The reaction of people to the burning of the Cathedral of Notre Dame in Paris has taken everyone by surprise, not for the shock effect it has on the human psyche, but for the positive response of people, worldwide, to what has happened.

It seems that this fire has become a blessing in disguise.

It has taken a fire to wake people up, to make them aware of the treasure before their very eyes, to enable them to appreciate what they might have been missing, and to motivate many to contribute hundreds of millions in dollars to the rebuilding and renovation of this great symbol of Western Civilization.

God, it seems, works in strange ways.

The great Cathedral of Notre Dame is a monument, in stone, to the age of faith, and to the great scholastic synthesis of faith and reason, of mankind’s relationship with God during the High Middle Ages. It was built from a teleological perspective, relating everything to God from which all things flow and towards which all things are ordered. It was built to last for the ages. My hope is that this monument to faith will still continue to endure throughout time.
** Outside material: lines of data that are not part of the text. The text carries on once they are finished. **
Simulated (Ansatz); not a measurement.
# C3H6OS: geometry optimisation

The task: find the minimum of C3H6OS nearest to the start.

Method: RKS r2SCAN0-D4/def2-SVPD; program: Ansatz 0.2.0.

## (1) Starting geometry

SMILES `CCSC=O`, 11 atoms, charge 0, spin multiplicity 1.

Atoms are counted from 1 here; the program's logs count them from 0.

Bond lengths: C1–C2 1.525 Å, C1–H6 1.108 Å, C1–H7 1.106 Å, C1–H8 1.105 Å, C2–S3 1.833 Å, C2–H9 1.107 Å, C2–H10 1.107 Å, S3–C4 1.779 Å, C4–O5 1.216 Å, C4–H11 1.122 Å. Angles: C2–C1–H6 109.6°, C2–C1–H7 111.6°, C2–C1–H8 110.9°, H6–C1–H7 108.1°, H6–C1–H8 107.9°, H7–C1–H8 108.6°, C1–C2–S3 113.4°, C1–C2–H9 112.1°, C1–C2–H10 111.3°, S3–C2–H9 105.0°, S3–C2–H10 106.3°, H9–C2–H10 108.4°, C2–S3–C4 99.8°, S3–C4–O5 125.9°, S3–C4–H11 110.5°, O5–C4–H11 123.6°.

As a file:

Notre Dame has an extraordinary history, having survived the worst effects of the French Revolution, the occupation of Nazi Germany, and the natural corrosion of centuries of decay. Every detail of this extraordinary edifice is interconnected and fits, perfectly, as part of the whole, showing the connection between mankind and the Creator in all its many aspects. As a place of worship and artistic creation, Notre Dame possesses the ingredients of St. Thomas Aquinas’s theory of aesthetics: clarity, integrity, and beauty.

When I was in France, as a student priest, back in the late 1960s, I was dismayed to see the great Cathedrals of France in a state of disrepair and uncleanliness. I’ve celebrated mass in several of them. This state of disrepair arose because the Cathedrals were properties of the State which did not take adequate care of them. The same, it seems, was happening to Notre Dame. It was going through some sort of renovation when the fire broke out.

It is amazing, if not providential, that this fire has taken place during Holy Week when we are called to journey through Christ’s Passion into the new life of the Resurrection.

Notre Dame in Paris is now experiencing the passion of dying to its former self. But, there is hope! There is the hope of a glorious, new beginning or Resurrection of this great Cathedral. Notre Dame, it seems, has become a symbol of the dying and rising to new life of all people of faith.

With God’s help and the generosity of His people, it will rise again like a phoenix from the ashes.